In some states, child support is based on several factors including the number of overnights each parent has with the child/children. By first developing the parenting plan, the mediator has an essential building block to assist the clients in structuring their financial settlement.
During this session, the mediator may meet with each party alone. Different mediators have different views on whether this meeting is confidential; the mediator should discuss this issue so that clients can proceed accordingly. Most clients appreciate the time in caucus, as it allows them to share the emotional details of their personal situation without worrying about their spouse's reactions.
If the case appears appropriate for spousal support because, for example, one party has been out of the work force, budgeting is a necessity. The mediator may provide budget work sheets for clients to complete, outlining current and projected expenses.
By the third session, clients often feel more comfortable with mediation. The focus of this session is on data analysis for child support and distribution of assets and liabilities. The agenda for the third session will usually encompass the following:
- Review child support based on child support guidelines.
- Discuss other financial issues related to the children.
- Review inventory of assets and liabilities.
- Decide how to divide assets and liabilities.
- Collect budgeting information.
Many courts require proof that parties have been provided with information regarding what child support would be according to that state's child support guidelines. Clients may choose to adjust the child support - that is also something the mediator should work through with clients. Additionally, if spousal support is also warranted, child support may be revised upward or downward depending on the amount of spousal support agreed to in Session Four.
There are frequent and recurring child expenses that must be addressed during this session including:
- Work-related childcare.
- Child's share of health insurance premiums.
- Out-of-pocket health care expenses of the child such as for orthodontia.
- Other extraordinary but forecast-able expenses such as SAT preparation classes.

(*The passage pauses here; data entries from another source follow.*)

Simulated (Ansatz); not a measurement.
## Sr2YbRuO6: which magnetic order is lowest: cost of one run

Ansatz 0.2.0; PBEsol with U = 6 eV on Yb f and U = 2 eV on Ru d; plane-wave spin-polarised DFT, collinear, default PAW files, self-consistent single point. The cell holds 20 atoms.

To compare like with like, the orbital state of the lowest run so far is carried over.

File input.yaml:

Some child-related costs cannot be anticipated at the time of the divorce; such as fees for summer camps or karate lessons. Parents often choose to share these costs or pay them in percentage to their incomes. The mediator may also bring up the following issues:
- Frequency and/or events that should trigger a child support modification.
- Age of emancipation for the children as related to the child support obligation.
- Any religious rites of passage and how they will be funded such as Bar Mitzvahs, First Communions, and…
- The parties' desires regarding the child's college education and costs.
Personal property is the first area discussed with respect to assets and liabilities. If the parties can decide how to divide their personal property on their own such as furniture, stereo equipment, television, computer equipment, antiques, photographs, the mediator will usually stay out of that process. If they cannot, the mediator may suggest they make an inventory of household items.
One methodology for dividing other marital assets and liabilities is to prepare a three-column spreadsheet program such as Excel. The total estate would be in Column One. Columns Two would be reserved for assets and liabilities the wife is receiving, and Column Three would be reserved for assets and liabilities for husband is receiving.
As an example, if the parties have a car worth $10,000 with a $5,000 loan, a house worth $250,000 with a $125,000 mortgage, and a bank account with $130,000, the total value of their entire estate as indicated in Column One would be $260,000. If the parties decide the wife is keeping the car, the car loan, the house and the mortgage, those values go in Column One, it is clear that she is getting 50% of the total assets. Please note that this is a simple illustration and does not adjust for potential taxes, sales commissions, and closing costs that may or not be considered in the mediation process.
Budgets, spousal support, and other outstanding issues are the focus of this issue. The agenda for the fourth session usually includes:
- Review parties current and forecasted budgets.
- A discussion of what is needed if there are shortfalls including spousal support.
- Review other outstanding issues including incomes taxes, religious issues, cost of the divorce, etc...
As with the balance sheet, the mediator will take data provided by the clients and create a spreadsheet with the parties' marital budget, and the projected budgets for each of the parties after the separation and divorce. There are many issues that influence the ease or difficulty of this task. It is usually easier if the parties are already living in separate residences and are employees rather than being self-employed. The parties' capacity for record keeping will influence the accuracy of the budget. For most clients, the goal is to capture the 20% of expenses that account for 80% of their budget.
The budgets either provide reassurance both parties will be self-sustaining and relatively comfortable or help identify shortfalls. The budgeting exercise provides information for a more rational discussion regarding spousal support, be it some type of interim support for several years, or in longer-term marriages, permanent alimony.
Outstanding issues usually addressed in this session include:
- Income taxes including exemptions for the children and filing status during the separation.
- Religious issues such as possibly religious Annulments for Catholic clients and Gets for Jewish clients.
- Whether the wife plans to change her name following the divorce.
- Social Security issues, including the ten-year rule.
- How the parties plan to pay the legal costs and fees for the divorce.
The focus of the fifth, and usually the last session is on reviewing the Draft Memorandum of Understanding (MOU) and amending/correcting it. The Draft MOU summarizes everything the parties have agreed to in the mediation process. The MOU is not intended as a legal document and will remain unsigned by the parties. It serves the purpose of putting in writing the goals, intentions and attitudes of the couple
If clients have not secured legal counsel, most mediators will supply a list of mediation friendly attorneys and will encourage their clients to contact a few attorneys so that they can inquire about fees, availability and approach. Frequently, mediators will suggest that clients also review the MOU with their accountant, tax accountant, and financial planner.
The last part of this session will be spent answering questions and addressing concerns. Most clients are comfortable with the MOU, but apprehensive about moving forward. Be assured that the hardest part of the process is done - the decision-making. The attorneys will review the MOU and help clients implement the agreement. The mediator will assure them that if any conflicts arise during the filing process, during the divorce, or after the divorce, they are free to come back to mediation to address those issues. A revised MOU, reflecting changes made by the clients in this session is sent to clients following this session.